THIS MATTER comes before the Court on Defendants KM-Logix, LLC, Maros Kmec, and Linda Kmec's Motion for Summary Judgment and Defendant Aliona Bejenuta's Motion for Summary Judgment.

Plaintiff, OSI Systems, Inc. ("OSI") brought this federal trade secrets case against KM-Logix, LLC, its owner Maros Kmec, and his wife Linda Kmec ("the Kmec Defendants") alleging Defendants misappropriated trade secrets to create a copycat website of OSI's in-house analytics tool, the FAR Compliance Portal ("the Portal"). OSI further alleges Aliona Bejenuta, a former employee of OSI, disclosed OSI trade secrets to the Kmecs, enabling Mr. Kmec to build his website, FARclause.com.

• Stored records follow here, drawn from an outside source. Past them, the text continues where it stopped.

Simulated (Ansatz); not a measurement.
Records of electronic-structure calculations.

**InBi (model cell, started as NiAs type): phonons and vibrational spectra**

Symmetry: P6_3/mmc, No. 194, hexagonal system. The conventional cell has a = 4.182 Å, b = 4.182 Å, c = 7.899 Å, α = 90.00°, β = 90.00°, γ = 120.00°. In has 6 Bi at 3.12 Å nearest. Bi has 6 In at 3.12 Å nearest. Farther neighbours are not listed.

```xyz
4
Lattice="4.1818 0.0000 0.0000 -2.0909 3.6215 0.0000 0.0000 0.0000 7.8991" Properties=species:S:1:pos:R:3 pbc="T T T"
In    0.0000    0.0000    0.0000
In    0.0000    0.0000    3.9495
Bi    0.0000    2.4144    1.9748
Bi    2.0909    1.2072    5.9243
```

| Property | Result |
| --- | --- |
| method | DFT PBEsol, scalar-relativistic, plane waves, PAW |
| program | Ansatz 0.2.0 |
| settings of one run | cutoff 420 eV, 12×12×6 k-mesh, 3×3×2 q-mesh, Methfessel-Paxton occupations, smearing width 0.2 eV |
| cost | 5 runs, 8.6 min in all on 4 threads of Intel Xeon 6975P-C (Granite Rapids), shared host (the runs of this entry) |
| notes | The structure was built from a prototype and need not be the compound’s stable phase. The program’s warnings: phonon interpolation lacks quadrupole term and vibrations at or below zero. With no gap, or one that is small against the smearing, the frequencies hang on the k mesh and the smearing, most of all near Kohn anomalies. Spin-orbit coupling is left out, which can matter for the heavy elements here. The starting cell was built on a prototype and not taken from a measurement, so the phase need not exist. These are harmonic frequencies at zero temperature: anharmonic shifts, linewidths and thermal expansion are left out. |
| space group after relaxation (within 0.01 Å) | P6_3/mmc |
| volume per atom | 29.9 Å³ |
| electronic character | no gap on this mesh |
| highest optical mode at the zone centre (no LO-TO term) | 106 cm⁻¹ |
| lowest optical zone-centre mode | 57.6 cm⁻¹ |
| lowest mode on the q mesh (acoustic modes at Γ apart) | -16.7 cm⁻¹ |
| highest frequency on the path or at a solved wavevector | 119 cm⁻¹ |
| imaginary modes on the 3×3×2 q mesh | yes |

OSI is a California based company that develops security and inspection systems, often contracting with the federal government. Defendant Maros Kmec is the sole owner, manager, and employee of KM-Logix, LLC, a Virginia limited liability company. Both Kmec Defendants have experience managing government contracts, but Ms. Kmec plays no role in KM-Logix. KM-Logix operates FARclause.com, a website created by Mr. Kmec that OSI claims is a copycat version of OSI's the Portal.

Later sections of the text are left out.